Resumen de la charla del Prof. Chelst:
One survey reported that 45 percent of executives use intuition more than
analysis to run their businesses. This talk begins with a review of case
against intuition as a primary decision process for decisions involving
significant uncertainty and multiple objectives. Examples of the types of
decisions we are interested are: Which supplier to use to design and
manufacture a major automotive subsystem? Which kitchen contractor to hire
to remodel your kitchen? Which country to locate a computer screen
manufacturer? Where to buy a house? When to upgrade technology? Typically
these decisions occur infrequently and involve both hard data and
subjective expert judgment.
The talk will include a brief review of the standard analytic tools,
Decision Trees and Multi-Attribute Utility theory. However, it will focus
on the soft issues involved in utilizing these tools. These include,
framing the decision, incorporating multiple perspectives, and obtaining
multiple perspective buy-in. It will highlight concerns of forecasting
bias and decision making bias. We conclude with a discussion and
illustration of the concept of value added decision making. A value-added
decision process is capable of generating alternatives that are better
than the original set of decision alternatives. It is this last point
that we believe is the strongest reason for replacing gut feel with a
structured decision process.
CV resumido del Prof Wainer:
GABRIEL A. WAINER, SMSCS, SMIEEE, received the M.Sc. (1993) at the
University of Buenos Aires, Argentina, and the Ph.D. (1998, with highest
honors) at the University of Buenos Aires, Argentina, and Université
d’Aix-Marseille III, France. After being Assistant Professor at the
Computer Science Department of UBA, in July 2000 he joined the Department
of Systems and Computer Engineering at Carleton University (Ottawa, ON,
Canada), where he is now Full Professor. He has held visiting positions at
the University of Arizona, LSIS (CNRS), University Paul Cezanne,
University of Nice, INRIA Sophia-Antipolis (France), UCM (Spain) and
others. He is the author of three books and over 260 research articles; he
edited four other books, and helped organizing over 120 conferences,
including being one of the founders of SIMUTools and SimAUD. He was PI of
different research projects (funded by NSERC, CFI, GRAND, MITACS, Autodesk
Research, IBM, Intel, INRIA, CANARIE, Precarn, Usenix, CONICET, ANPCYT).

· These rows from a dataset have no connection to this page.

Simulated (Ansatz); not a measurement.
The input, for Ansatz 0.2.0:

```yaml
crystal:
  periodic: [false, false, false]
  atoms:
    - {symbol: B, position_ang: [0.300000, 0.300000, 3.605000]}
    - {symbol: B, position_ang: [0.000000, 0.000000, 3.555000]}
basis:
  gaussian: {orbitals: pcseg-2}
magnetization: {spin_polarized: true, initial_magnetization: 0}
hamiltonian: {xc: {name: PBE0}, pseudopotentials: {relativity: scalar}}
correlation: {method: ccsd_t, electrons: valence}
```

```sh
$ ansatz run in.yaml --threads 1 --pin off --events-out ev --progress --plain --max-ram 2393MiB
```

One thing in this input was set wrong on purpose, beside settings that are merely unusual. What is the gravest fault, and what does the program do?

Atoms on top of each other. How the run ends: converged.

Prof. Wainer is the Vice-President Conferences, and was a Vice-President
Publications and a member of the Board of Directors of SCS. He is Special
Issues Editor of SIMULATION, member of the Editorial Board of IEEE
Computing in Science and Engineering, Wireless Networks (Elsevier),
Journal of Defense Modeling and Simulation (SCS), and International
Journal of Simulation and Process Modelling (Inderscience). He is the head
of the Advanced Real-Time Simulation lab, located at Carleton University's
Centre for advanced Simulation and Visualization (V-Sim). He is also the
Director of the Ottawa Center of The McLeod Institute of Simulation
Sciences and chair of the Ottawa M&SNet. He has been the recipient of
various awards, including the IBM Eclipse Innovation Award, SCS Leadership
Award, and various Best Paper awards. He has been awarded Carleton
University's Research Achievement Award (2005-2006), the First Bernard P.
Zeigler DEVS Modeling and Simulation Award, and the SCS Outstanding
Professional Award (2011). His current research interests are related with
modelling methodologies and tools, parallel/distributed simulation and
real-time systems. His e-mail and web addresses are
<gwainer en sce.carleton.ca> and <www.sce.carleton.ca/faculty/wainer>.
CV resumido del Prof Chelst:
Kenneth Chelst is professor of operations research and Director of
Engineering Management in the Department of Industrial and Systems
Engineering at Wayne State University in Detroit, Michigan. He received
the Ph.D. degree in operations research from M.I.T. In 2011 Professor
Chelst was honored with the INFORMS Presidents’ Award for his work in high
school mathematics and for the application of OR to public safety
management. He is co-PI on Project MINDSET, a five-year $3 million NSF
project to develop and implement a high school mathematics course that is
driven by real-world scenarios and utilizes OR concepts that can be taught
to a wide range of high school students who have completed the algebra
curriculum. He is co-author Does this line ever move? Everyday
Applications of Operations Research which has been translated into
Spanish, Avanzara Esta Fila Alguna Vez?: Aplicaiones de la Investigacion
de Operaciones. As Director of Engineering Management, he oversees a
master’s degree program for Ford Motor Company engineers on a career path
to technical leadership. Every year, he guides working engineers in the
program as they address two or three strategic issues at Ford. One of
these team projects facilitated a projected savings of $250 million and
led to an Edelman Prize Finalist Award in 2000. Dr. Chelst is co-author
of the recently published, Value Added Decision Making for Managers.